The great coaches of the Pam Pack
Published 4:47 pm Friday, January 17, 2020
In recent articles, I have mentioned some of the better athletes in the past that have played for the Pam Pack. Without good coaching, these young men would not have had any direction or have reached the level of excellence they did. We all remember the legendary J.G. “Choppy” Wagner, who headed our football program for years. Today, the high school stadium is named for him because of the legendary status he earned, and deservingly so. He is in the NCHSAA Hall of Fame, but I think Coach would even tell you that without good assistant coaches this would not have been possible.
The first assistant that I remember is coach Bill Sweel. He also served as the basketball coach and this is where I first met coach Sweel. I was a young boy not yet in school when Bubba and I would shoot on the side goals in the gym. Coach Sweel would allow us to do this as long as we kept our ball off the main floor. He also gave me my first leather basketball. Coach helped in football and they formed a great team.
Once I got old enough to enter J.S. Small school, I got to meet coach Pete Everette. He was one of the nicest people I have ever met, and his disposition was meek and mild. I do not think I ever heard him raise his voice in our physical education classes. He also was a big help to coach Wagner. At that same time came our head basketball coach from Belhaven and one of my favorites, along with coach Alligood. Coach Chapin and Bartow Houston coached our jayvee football team and coach Alligood assisted in football and coached baseball. In my ninth-grade year, Graham Singleton returned home to coach the offensive line and teach us math until the end of the year. That is when Ted Day returned to coach the offensive line and some have said that he was the best offensive-line coach they have ever had in high school He was a ball of fire, and he played like it and deserves to be in the East Carolina University Hall Of Fame. Coach Wagner really liked a former player, Danny McNeill, who was a lineman for Coach, and he allowed Danny to coach his OL until his retirement in 1967 when he moved to coach the jayvee team with Danny and Riley Roberson.
This is when coach Dick Cherry took the helms of the Pam Pack program. Coach Cherry was one of the greatest to wear the blue and white! He was a former Little All-American at ECU and could back that up with his talent. He had previously coached at Elizabeth City but wanted to return to his beloved Washington. He was coach Wagner’s handpicked successor, along with Danny McNeill and a host of others. This is also when Joe Tkach came to Washington. Joe was a great player at ECU and a member of the Wild Dog defense and he also wrestled for coach John Welborn. Joe later became the athletic director and wrestling coach at Washington High School and was highly successful.

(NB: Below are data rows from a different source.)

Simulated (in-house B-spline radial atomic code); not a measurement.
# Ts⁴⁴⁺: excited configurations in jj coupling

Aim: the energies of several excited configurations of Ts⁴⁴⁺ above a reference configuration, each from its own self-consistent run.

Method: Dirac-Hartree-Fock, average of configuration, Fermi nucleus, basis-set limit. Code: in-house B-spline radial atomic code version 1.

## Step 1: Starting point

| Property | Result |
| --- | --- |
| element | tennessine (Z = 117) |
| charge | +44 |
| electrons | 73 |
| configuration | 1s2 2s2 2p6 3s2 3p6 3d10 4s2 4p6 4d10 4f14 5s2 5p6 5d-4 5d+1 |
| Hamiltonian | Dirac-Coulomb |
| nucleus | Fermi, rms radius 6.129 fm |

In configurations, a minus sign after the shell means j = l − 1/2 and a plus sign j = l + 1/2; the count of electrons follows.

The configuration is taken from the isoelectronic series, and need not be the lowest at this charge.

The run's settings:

This kind of wears my memory out, and I am sure that I have left someone out. Somewhere along the line, I think Zoph Potts assisted, but I cannot remember. Please forgive my memory if I have left some one out — I honestly can say it was not intentional. These men helped establish “The Long Blue Line” that everyone talks about today. Thanks for all you did! On Friday night, Kugler Field was the place to be!
I have learned many valuable lessons between two white lines, and I am forever thankful to everyone who coached me!
— Harold Robinson Jr. is a former coach at Williamston High School for 31 years and on the East Carolina coaching staff for 12 years.